In 2015 Florence and the Machine sailed through the tricky third album with the well received How Big, How Blue, How Beautiful. The album was different, but it still had that distinctly Florence thread weaved throughout. After stepping in for the Foo Fighters at Glastonbury, if they weren’t already, the band became a household name. Returning three years later with High As Hope arguably put Florence and the band in a difficult position; play it safe and appeal to the increasing audience, or continue to artistically progress, risking upset from radio listeners.
Thankfully, Florence certainly didn’t play it too safe with the latest release. Whilst High As Hope is far from an avant-garde curveball, it has certainly tiptoed away from the upbeat orchestral pop of Dog Days Are Over or Shake It Out. Welch has taken a slight detour down an avenue with a darker sound, deeper lyrics and a raw production. But Florence has continued to stay relevant, noteworthy and interesting, a challenge that many artists struggle with.

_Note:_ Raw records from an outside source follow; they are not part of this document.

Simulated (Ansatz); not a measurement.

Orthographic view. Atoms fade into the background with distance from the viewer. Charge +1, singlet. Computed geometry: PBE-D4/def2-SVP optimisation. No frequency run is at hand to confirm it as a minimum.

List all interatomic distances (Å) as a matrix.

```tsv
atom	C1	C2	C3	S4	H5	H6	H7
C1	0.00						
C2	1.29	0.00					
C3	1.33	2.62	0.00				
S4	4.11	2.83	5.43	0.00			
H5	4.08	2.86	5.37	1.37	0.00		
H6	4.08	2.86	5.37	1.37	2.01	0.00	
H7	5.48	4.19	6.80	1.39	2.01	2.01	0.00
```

The greatest change of all is in the instrumentation and production of the album. Many of her most well known songs are light but rich, colourful yet precise. Although Welch has experimented with a range of genres and styles, there has generally been a sense of playfulness, songs that can be played at summer parties and on road-trips. Whilst this isn’t entirely left behind, there generally is a great change in tone and style. Take lead single Sky Full Of Song for example. Its power is in its bareness which compliments the vulnerability of Florence’s voice. A dark sense of isolation lingers throughout and places a great contrast to the most familiar of her older songs.
This change however is not such a negative, but a constructive and positive step forward continuing Florences’ already established diversity. Big God continues with the overcast and dramatic instrumentation. Opening with a low and heavy piano, this foundation built on with some typical Jamie xx style effects, Big God alludes towards an operetta in its theatrical production. Guest features by Sampha on Grace build on this. Whilst the tone here is quite distinct, the instrumental structure is quite similar; a sparse introduction with just a piano and Welch’s vocal. However, unlike previous releases, neither song has a thunderous or dirty chorus. Although there are moments of depth and layer, High As Hope feels more mature in its overall sound, with more precise, distinct and effective performances.
Vocally, there is little up for dispute. Florence delivers exactly what you expect of her, pleasantly in places a little more, and fortunately nothing less. There are brief moments where I hoped her voice would (or could) be pushed a smidgen further, to add an extra layer of awe and surprise, but overall there is little scope for disappointment. Welch has one of the most distinct and impressive voices of all contemporary artists and sometimes, less can also be more. Florence also plays to this by softening her voice in places, such as on The End Of Love, complimenting the more natural tone of the album. High As Hope reveals a new side of Florence, whilst still showcasing her raw power, a vulnerability is expressed, keeping her latest release fresh.
Lyrically, High As Hope provides the most personal and poignant moments from Welch so far. Grace perhaps is the finest example of this. A song to her younger sister, Grace recites Welch’s lowest and most selfish moments, recalling Florence’s more experimental times with walls melting and the presence of mermaids everywhere; an allusion to drug consumption ruining her younger sisters birthday. Grace also talks of Florence trying to make her mouther proud and hints at her dyslexia. So candidly discussing these imperfections is what makes Grace so perfect. Watching Florence serenely leap around the biggest stages in the world makes it difficult to realise sometimes that she is of course just like you and I, human, and naturally flawed. Much the same can also be said for South London Forever. The opening in particular pinpoints The Joiners Arms, a pub Florence used to attend, and her evenings ‘with the art students and the boys in bands high on E and holding hands with someone that I just met’. The lack of mysterious metaphor leaves a refreshingly understandable and relatable lyric that is both honest and straightforward. Whilst critics may argue the album is too personal in places, as an established name, these pinpoints provide an interesting insight into the life behind the name.
As a fan of Florence, this was an anticipated release and one which hasn’t disappointed. Dare I say it, Florence for me is a more contemporary, approachable and mainstream silhouette of the mesmerising Kate Bush. By pushing the boundaries of modern pop music, vocally, musically and in places lyrically, Welch is almost replicating the skills of Bush, albeit with far more confined boundaries, thus allowing a greater appeal for the radio and to festivals. In the swamp of uninventive sell-out music charts, Florence has remained refreshing. At the core, Florence and the Machine are an “indie” rock band, yet Welch’s ability to appeal across the board has made her a global star. High As Hope may test some of her fans, but it will certainly keep them intrigued. Comparatively to her previous releases, High As Hope is neither better nor worse than any of them. Personally, I rate all four albums roughly equally. They all have something slightly different to offer, all with their strengths and weaknesses. Whether Florence will continue down this slight detour is a mystery, but if she does, the future will certainly be interesting.